First BIM Lawsuit Settled

Posted on May 30, 2011


An agreement has been reached in what is believed to be the first design- or construction-related lawsuit involving building information modeling (BIM).

Generally prior related case law helps guide later decisions in similar lawsuits. However, BIM is a new frontier for construction law. For this reason, many people in and tangentially related to construction are paying attention to how this case resolves itself.

Those familiar with BIM and how it facilitates work between the design and construction team may recognize that BIM’s most obvious legal concern is that it blurs the line between where design roles end, legally, and construction roles begin, or where A/E stops and C starts.

Specifics of the case in question seem to point to lack of communication between architect, MEP subcontractor and contractor. From my experience with BIM, teams can get lulled into a false belief of instantanous information transfer as a solution for old fashioned face-to-face discussions. Real-time change to the design has BIM modelers believe everyone knows what is going on, and that teams do not need as many meetings to discuss changes. Strangely, teams must communicate more with BIM, which is not a bad thing.

A few things of note with this case.  First, BIM has been around quite a while, maybe a decade or so. If this is the first known litigation centering on BIM, that is not a bad track record at all. Second, this case appears to be generated from the design-bid-build procurement method. If this project was procured via integrated design-build, which Haskell executes, the 0nly potential dispute would be between the design-builder and the MEP subcontrator. This would not materially affect the owner, or if it did via schedule or cost, it would be the responsibility of the design-builder to remedy behind closed doors with its team, not for the owner to sort out.
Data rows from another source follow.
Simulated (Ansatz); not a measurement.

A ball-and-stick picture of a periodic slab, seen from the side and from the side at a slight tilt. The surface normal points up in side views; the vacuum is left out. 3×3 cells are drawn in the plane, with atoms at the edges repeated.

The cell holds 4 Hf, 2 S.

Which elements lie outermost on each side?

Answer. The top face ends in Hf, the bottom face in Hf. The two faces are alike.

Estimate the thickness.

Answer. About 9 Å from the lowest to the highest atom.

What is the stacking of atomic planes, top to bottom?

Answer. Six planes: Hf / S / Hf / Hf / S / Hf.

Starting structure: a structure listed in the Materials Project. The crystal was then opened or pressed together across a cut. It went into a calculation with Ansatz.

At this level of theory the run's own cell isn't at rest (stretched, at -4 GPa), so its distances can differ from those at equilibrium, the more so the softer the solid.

Like other innovations before it, BIM is treading on new ground, figuratively and especially legally. Although an established and broadly-accepted design and construction production and coordination tool, BIM’s legal history is almost nil; in effect it is a legal Wild West until some general guidelines and benchmarks are set. As owners sift through the fact surrounding this case and what it all means philosophically for their projects, consider what this means for even more nascent and less-accepted industry inventions like integrated project delivery (IPD). The risk averse out there may want to wait several years for IPD’s legal watershed moment before diving in with both feet.